In Praise of The Inessential, Optional, Unrequired, and Otherwise Unnecessary

Closeup shot of stirring cherry jam with spoon in metal saucepan

I love making preserves. I am the jam, jelly, and marmalade queen, man. Beyond fancy cars, beyond jewellery, beyond a pair of handmade tango shoes from Buenos Aires, homemade preserves are where luxury is at.

What makes them luxurious? The fact that someone took old-fashioned time and care to make them. And furthermore, took time and care to make them when it really isn’t necessary. Think about it: no matter how good, a jar of jam is still a jar of jam, and it’s pretty much something that anyone can buy anywhere. And yet people like me – without orchards or even a single fruit tree – find themselves in the kitchen, thoughtfully stirring pans of sugared fruit.

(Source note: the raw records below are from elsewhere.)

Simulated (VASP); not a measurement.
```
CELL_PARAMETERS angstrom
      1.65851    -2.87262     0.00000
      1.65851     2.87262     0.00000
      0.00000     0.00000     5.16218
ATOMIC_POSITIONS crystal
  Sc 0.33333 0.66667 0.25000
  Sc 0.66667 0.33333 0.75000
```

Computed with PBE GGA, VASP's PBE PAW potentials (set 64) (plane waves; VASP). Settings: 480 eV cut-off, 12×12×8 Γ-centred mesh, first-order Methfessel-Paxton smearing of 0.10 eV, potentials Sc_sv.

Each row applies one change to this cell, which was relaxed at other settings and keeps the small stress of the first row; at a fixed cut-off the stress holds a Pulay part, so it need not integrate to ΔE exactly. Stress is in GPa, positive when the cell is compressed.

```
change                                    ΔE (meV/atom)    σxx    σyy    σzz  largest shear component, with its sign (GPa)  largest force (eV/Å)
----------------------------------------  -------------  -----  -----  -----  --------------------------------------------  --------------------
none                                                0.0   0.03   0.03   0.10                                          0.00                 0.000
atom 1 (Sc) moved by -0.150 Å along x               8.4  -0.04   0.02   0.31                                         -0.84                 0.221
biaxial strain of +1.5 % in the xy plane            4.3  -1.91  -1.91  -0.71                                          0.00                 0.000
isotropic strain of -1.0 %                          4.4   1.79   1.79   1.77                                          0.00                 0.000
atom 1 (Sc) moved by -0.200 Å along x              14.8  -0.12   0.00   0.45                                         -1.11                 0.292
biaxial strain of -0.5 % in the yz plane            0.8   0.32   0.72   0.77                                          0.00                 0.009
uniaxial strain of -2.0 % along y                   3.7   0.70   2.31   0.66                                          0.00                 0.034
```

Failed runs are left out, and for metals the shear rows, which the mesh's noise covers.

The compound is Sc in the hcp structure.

Luxury. The luxury of the unnecessary.

A luxury that’s becoming rarer every day. Why?

Well, it’s certainly not time: we actually have more leisure time now than we did 40 years ago, even if it doesn’t seem that way. (And “seem” is right: the faster pace of our lives affects how we perceive time, and how we distribute it makes us feel that there isn’t enough of it.)

But there’s another issue: that despite us seeing ourselves as modern, forward-thinking people, we still have profoundly puritanical* roots, and as many of the old virtues are set aside in this brave new world, the puritan inside us still needs expression. And the most common expression is our attitude towards our usage of time.

Truly. Most of us tend to pride ourselves on being open-minded, non-judgmental individuals, and yet when we see someone doing something we think is unnecessary, we exclaim, “How do you have time for THAT?” Rather than being sorry that we don’t have time to do that thing, we feel… well, we feel a little important. A little virtuous. Years ago in an ad for supermarket cakes, two schoolgirls compare lunches: one displays the homemade goodies her mother has made her, and then the other displays the supermarket cake and says, “My mum packed me this – because SHE has a LIFE?” And if that’s not self-righteous, or judgmental, or self-important, I’ll eat my tall, black Puritan’s hat.

Get a life, we say, meaning a life that includes only The Important Stuff. Because, in some whacky reasoning we picked up somewhere along the way, we figure that when we only do Important Stuff, that makes us Important.

Not that I’m against Important Stuff. What I’m against is that relatively few of us sit down to ask whether what we’re doing is important to us, to whether it’s someone else’s idea of important. (Take “Time is money”, for example. Is this our personal philosophy, or that of the people who first put clocks in factories in the 18th Century? And who was that money for really: the workers or the factory owners? Seriously.)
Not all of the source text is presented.